We all noticed it. My daughter stepped outside the apartment door this morning and ran straight back inside asking for her school cardigan. As I sat in the interlude between one school pick up and the next later in the day, I felt the bite of the air for the first time and was suddenly cold in my summery top. Even in California winter approaches it seems, perhaps with more stealth than elsewhere but with no less intent.
We’ve adjusted these past weeks to the cadence of the new academic year; fresh patterns and habits have begun to coalesce and take shape. There’s a playground that we like to visit, now that our son’s transition to high school has added a second stop to the school run. It’s on the grounds of a recreation center, imaginatively constructed with several different spaces for free play. I spend time there most afternoons watching my daughter swing and slide happily as the dog snuffles, ever hopeful, amidst the fallen brown leaves and strewn pink blossoms, until my son hops off the yellow school bus and we are reunited once more for an evening of family. Our dog adores any activity where he is simply one of the children; this daily interlude adds a wonderful dimension to his experience. He sits with me in silent patience in the car, waiting for my daughter to come bouncing out of school. At the very end, he rushes impatiently to greet my son, who not so long ago, ran and climbed in autumnal playgrounds on chilly Manhattan school afternoons.

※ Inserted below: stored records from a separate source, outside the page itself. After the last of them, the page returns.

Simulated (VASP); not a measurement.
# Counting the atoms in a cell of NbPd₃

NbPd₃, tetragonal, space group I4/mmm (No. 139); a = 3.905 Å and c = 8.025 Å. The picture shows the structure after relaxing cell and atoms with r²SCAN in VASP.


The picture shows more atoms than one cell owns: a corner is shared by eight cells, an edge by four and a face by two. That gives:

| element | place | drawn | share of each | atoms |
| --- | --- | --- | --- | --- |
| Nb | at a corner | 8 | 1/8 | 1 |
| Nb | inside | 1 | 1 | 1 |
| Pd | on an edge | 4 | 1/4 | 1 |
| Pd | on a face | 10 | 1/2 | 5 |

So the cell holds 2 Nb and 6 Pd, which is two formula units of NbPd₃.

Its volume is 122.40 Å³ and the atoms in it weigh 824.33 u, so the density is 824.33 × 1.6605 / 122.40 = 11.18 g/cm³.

As I sit, amidst the leaves turning brown all around me, I’m reminded of the passage of time which is much on my mind these days. Why this is exactly I couldn’t say. Perhaps it’s simply seasonal, perhaps because our dog is a little unwell at the moment or perhaps simply because my younger one has started school and the kingdom of babyhood has drawn up its bridges and concealed itself within a different dimension. Whatever the reason, I sit with the feeling of concern: time and life pass us by so quickly and are both so fleet of foot. Have I truly noticed others, I wonder? Have I given enough, have I used the tools that my Buddhist faith has provided me with to the best of my ability? And so the chill in the air serves as the sharpest and the kindest of notices to live and walk with the greatest of care; attuned to the wily treachery that lies within. To strive in the cultivation of the virtuous, the noble and the fine and to remember that, in the final end, it is only with one’s own eyes that one can truly see one’s character.